Will Jenkins, B1Daily

The world often speaks about Africa as a continent of immense potential.

It possesses vast mineral wealth. It contains some of the world’s fastest-growing populations. Its nations control strategic shipping routes, critical rare earth resources, energy reserves, and agricultural land that will become increasingly important during the 21st century.

Yet despite these advantages, Africa rarely sits at the center of the world’s major geopolitical decisions.

Why?

One argument frequently raised by military strategists is simple: international politics has always been heavily influenced by military power.

History offers numerous examples.

The world’s most influential nations tend to possess not only strong economies but also powerful militaries capable of projecting force beyond their borders. The United States, Russia, China, France, and the United Kingdom all maintain advanced military capabilities. Several possess nuclear weapons. Others operate global naval fleets, strategic bombers, missile forces, and sophisticated defense industries.

Military power does not automatically create influence.

But influence becomes significantly harder to achieve without it.

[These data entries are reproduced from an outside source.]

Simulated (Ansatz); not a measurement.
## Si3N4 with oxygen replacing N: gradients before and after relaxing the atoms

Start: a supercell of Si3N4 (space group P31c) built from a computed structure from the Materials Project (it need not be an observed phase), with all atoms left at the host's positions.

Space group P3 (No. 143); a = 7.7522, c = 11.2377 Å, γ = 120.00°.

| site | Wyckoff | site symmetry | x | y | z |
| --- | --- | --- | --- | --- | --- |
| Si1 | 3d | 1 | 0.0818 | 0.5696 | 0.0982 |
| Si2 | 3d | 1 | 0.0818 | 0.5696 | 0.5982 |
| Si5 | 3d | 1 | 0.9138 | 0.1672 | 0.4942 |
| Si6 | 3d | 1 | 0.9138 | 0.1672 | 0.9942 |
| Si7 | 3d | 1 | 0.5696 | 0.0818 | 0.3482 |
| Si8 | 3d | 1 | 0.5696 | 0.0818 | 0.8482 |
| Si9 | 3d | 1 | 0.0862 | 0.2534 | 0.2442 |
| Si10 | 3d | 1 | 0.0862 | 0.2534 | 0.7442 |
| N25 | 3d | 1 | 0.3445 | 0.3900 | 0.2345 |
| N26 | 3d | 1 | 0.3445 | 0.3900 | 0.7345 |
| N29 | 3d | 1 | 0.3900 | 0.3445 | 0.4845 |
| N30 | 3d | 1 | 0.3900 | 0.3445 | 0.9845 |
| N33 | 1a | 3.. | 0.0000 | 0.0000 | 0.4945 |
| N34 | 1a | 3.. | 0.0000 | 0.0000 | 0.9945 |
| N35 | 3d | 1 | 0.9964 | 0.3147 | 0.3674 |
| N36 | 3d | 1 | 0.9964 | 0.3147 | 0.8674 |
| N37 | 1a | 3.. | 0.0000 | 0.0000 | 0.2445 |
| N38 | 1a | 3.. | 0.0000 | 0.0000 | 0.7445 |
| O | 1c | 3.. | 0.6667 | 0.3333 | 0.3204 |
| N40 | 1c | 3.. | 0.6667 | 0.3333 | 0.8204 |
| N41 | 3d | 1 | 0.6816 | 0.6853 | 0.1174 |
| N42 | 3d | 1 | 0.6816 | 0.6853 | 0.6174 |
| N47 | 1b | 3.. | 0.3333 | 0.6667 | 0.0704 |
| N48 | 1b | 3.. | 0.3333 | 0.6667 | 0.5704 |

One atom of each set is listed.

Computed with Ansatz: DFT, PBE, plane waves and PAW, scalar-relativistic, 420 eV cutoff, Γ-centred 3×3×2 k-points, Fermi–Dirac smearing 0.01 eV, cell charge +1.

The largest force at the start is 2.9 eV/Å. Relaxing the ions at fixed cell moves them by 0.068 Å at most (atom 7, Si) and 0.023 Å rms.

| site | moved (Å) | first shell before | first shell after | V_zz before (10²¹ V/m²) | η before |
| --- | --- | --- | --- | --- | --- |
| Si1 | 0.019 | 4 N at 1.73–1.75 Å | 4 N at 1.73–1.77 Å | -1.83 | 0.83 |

Africa currently has no recognized nuclear weapons state. The continent once hosted a nuclear program in South Africa, but those weapons were voluntarily dismantled decades ago. Today, no African nation possesses the strategic deterrent capabilities that often force major powers to take a country’s security concerns more seriously.

In global politics, deterrence matters.

Nuclear weapons create strategic realities that cannot be ignored. Nations possessing them often enjoy greater freedom of action and stronger bargaining positions in international negotiations. Whether one supports nuclear proliferation or not, the geopolitical reality is difficult to deny.

Military strength extends beyond nuclear weapons.

The continent also lacks large-scale indigenous weapons industries capable of producing advanced fighter aircraft, strategic missile systems, long-range air defense networks, nuclear submarines, or next-generation military technologies at the scale seen in major powers.

As a result, many African militaries remain dependent on foreign suppliers for critical defense equipment.

Dependence creates limitations.

Countries that manufacture their own weapons often gain strategic flexibility. Countries that import them frequently face political conditions, export restrictions, maintenance dependencies, and supply chain vulnerabilities.

The result is a continent that often finds itself reacting to global events rather than shaping them.

Critics of this argument point out that military power alone does not explain Africa’s position. They note that political fragmentation, economic challenges, infrastructure deficits, trade barriers, corruption, and limited continental integration also play major roles.

These criticisms are valid.

A powerful military without a strong economy rarely produces lasting influence.

Yet military capability remains a major component of national power.

The countries that dominate international institutions today generally possess a combination of economic strength, industrial production, technological innovation, and military deterrence. Rarely does one exist without the others.

For Africa to increase its global influence, the answer may not necessarily be nuclear weapons.

The more practical path could involve developing stronger defense industries, expanding domestic manufacturing capabilities, improving military interoperability among African states, investing in aerospace technologies, and building the economic foundations that support long-term military modernization.

The continent’s future influence may ultimately depend less on acquiring weapons of mass destruction and more on building the industrial and technological ecosystems that make great powers possible.

Military strength is often the visible symbol of national power.

But behind every powerful military stands something even more important: factories, engineers, scientists, infrastructure, and an economy capable of sustaining strategic ambition.

Africa already possesses the resources.

The question is whether it can transform those resources into the kind of comprehensive power that commands greater attention on the world stage.